Solved – Prior for a linear transformation matrix: Matrix Normal Distribution

conjugate-priorlinear algebramodelingnormal distribution

I have been trying to derive some conditional distribution for parameters of a linear transformation (represented as a matrix) and I had a lot of help on this thread yesterday. However, I realised I did something which could be a terrible mistake.

So, I have vector valued observation $y$, which is modelled as a linear combination of another observation $x$.

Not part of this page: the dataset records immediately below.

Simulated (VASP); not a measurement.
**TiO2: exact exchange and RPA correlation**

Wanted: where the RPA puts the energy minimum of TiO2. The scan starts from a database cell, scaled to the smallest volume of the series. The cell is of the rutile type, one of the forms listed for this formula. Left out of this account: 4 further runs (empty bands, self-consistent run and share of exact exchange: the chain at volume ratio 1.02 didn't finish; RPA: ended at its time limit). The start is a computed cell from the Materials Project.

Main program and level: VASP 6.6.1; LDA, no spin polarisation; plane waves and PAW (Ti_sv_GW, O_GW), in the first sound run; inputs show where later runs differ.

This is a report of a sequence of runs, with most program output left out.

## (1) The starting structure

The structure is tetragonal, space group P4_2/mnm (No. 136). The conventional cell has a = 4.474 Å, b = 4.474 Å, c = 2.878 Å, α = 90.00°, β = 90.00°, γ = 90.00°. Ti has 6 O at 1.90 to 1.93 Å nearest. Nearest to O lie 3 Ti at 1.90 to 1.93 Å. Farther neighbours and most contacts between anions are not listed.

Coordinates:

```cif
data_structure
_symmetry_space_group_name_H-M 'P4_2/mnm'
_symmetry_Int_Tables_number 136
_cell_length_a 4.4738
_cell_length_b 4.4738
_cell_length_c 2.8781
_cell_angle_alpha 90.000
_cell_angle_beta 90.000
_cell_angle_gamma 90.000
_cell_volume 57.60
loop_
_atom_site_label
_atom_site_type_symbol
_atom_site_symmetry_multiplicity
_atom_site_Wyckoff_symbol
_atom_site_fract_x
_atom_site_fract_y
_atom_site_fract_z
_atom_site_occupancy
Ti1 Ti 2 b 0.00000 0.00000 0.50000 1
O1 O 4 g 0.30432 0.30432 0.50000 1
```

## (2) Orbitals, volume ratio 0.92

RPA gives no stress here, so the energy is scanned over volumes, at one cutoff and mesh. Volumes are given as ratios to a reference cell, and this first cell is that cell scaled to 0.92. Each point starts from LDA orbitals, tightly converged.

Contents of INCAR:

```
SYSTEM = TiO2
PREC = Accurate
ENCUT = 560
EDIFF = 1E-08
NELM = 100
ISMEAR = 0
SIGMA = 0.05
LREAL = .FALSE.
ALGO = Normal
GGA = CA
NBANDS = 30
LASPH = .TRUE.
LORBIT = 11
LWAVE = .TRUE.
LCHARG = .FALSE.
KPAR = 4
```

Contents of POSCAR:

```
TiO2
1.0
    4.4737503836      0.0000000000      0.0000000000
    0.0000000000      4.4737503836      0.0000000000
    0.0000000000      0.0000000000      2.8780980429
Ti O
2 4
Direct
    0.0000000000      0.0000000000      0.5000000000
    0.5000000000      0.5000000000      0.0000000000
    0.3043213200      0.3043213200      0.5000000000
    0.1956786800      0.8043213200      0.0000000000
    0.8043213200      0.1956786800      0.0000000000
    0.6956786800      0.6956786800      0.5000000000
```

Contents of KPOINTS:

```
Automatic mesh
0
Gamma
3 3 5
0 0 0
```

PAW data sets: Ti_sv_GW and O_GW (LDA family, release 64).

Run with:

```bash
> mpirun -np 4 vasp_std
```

The way $y$ is modelled is:

$$
y \sim \mathrm{N} (Ax, \Sigma).
$$

The thing to note here is that $A$ is a matrix. Now, I wanted to put a normal prior on the transformation parameters i.e. the entries of $A$ and I do that as:

$$
A \sim \mathrm{N} (A_0, \nabla).
$$

Now, here I see $A$ as a vector. Now, when I tried to get the conditional distribution of $A$ by multiplying the two Gaussians, I ran into a bit of trouble because of this matrix-vector discrepancy. I could not separate the terms properly as was suggested by Glen_b in that thread (because my question had the mistake and I did not realize that then).

I was wondering if there is a way to deal with this so that I can still derive the conditional distribution in a closed form way. Perhaps, what I have done is valid and I need to find some linear algebra tricks to make this work. However, I think that might not be the case.

On a more hopeful note, I see that there is this Matrix Normal Distribution Would it be possible to use this as a prior for the transformation matrix $A$ and would it still be possible to get a closed form solution for the conditional posterior? I am sure this entity is a lot more complex to manipulate but perhaps someone with more expertise can confirm if this is a good road to go down.

Best Answer

If you observe $Ax = (x^\top \otimes I_m) vec(A)$, then you can put a prior over $A$ (matrix-normal prior is on $vec(A)$), so you can do proper Gaussian inference, in closed form. As far as I am aware, you need to put a special structure on prior covariance matrix to make the inference tractable. Regarding posterior updates, you can find exactly what you are looking for, from here. (Sec. II-B, Inference section). Note the special structure on the covariance matrix.